So the voltage C = R2 = 0. I3 = I1. I2 = 0

 

[kuruman]

So, Capacitor and Resistor 2 have same voltage that is zero?

Yes, they always have the same voltage and that voltage is instantaneously zero at t = 0.

So the voltage C = R2 = 0. I3 = I1. I2 = 0

Yes. What is the value in Amperes for I1 (or I3)?

 

[Helly123]

Yes, they always have the same voltage and that voltage is instantaneously zero at t = 0.

Yes. What is the value in Amperes for I1 (or I3)?

That is. I am still confused. Should we take into account the R2? When R2 has no current? I think no right? So, I1 = 6V/2kohm = 3mA

 

[kuruman]

Should we take into account the R2? When R2 has no current? I think no right?

Right. When R2 has no current it's like a straight wire the same as the capacitor and there is zero voltage across it.

So, I1 = 6V/2ohm = 3A

Not exactly. R1 = 2 kΩ, not 2 Ω.

 

[Helly123]

Right. When R2 has no current it's like a straight wire the same as the capacitor and there is zero voltage across it.

Not exactly. R1 = 2 kΩ, not 2 Ω.

I have edited. Btw, after sufficient of time. Capacitor gets charged. So, I3 = 0? No direct current across capacitor?

 

[kuruman]

Btw, after sufficient of time. Capacitor get chared. So, I3 = 0? No direct current across capacitor?

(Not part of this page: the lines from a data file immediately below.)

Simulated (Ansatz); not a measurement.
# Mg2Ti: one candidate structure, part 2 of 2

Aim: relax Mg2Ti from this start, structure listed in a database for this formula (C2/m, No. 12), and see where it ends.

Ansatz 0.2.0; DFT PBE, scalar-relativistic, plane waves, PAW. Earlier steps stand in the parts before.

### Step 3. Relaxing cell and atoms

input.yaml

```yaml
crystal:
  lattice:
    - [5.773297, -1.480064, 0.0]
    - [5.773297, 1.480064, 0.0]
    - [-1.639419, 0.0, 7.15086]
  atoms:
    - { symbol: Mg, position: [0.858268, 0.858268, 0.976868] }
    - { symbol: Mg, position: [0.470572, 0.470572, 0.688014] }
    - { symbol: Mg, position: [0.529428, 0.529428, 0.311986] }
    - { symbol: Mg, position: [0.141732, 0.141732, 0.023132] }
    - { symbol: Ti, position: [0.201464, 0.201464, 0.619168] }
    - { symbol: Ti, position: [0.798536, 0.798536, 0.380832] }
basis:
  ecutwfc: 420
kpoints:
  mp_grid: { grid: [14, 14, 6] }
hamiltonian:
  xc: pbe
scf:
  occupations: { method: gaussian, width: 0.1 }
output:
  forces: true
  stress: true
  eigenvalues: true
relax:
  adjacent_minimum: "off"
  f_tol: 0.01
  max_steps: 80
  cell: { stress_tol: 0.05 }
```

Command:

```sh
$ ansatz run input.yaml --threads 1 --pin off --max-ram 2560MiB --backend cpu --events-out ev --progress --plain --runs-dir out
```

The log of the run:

Correct. This gives you a new circuit to analyze in which the capacitor is like an open switch. What does this say about the currents I1, I2 and I3?

 

[Helly123]

Correct. This gives you a new circuit to analyze in which the capacitor is like an open switch. What does this say about the currents I1, I2 and I3?

I3 = 0. I2 = I1. But.. if we take into account R2 to find I3, R2 + R1 = 4/3 kohm. Should we take into account R2? Capacitor will have voltage. Will the voltage affect the 6V ?

 

[kuruman]

R2 + R1 = 4/3 kohm.

How do you figure? If R1 = 2 kΩ and R2 = 4 kΩ, what is R1 + R2?

 

[Helly123]

How do you figure? If R1 = 2 kΩ and R2 = 4 kΩ, what is R1 + R2?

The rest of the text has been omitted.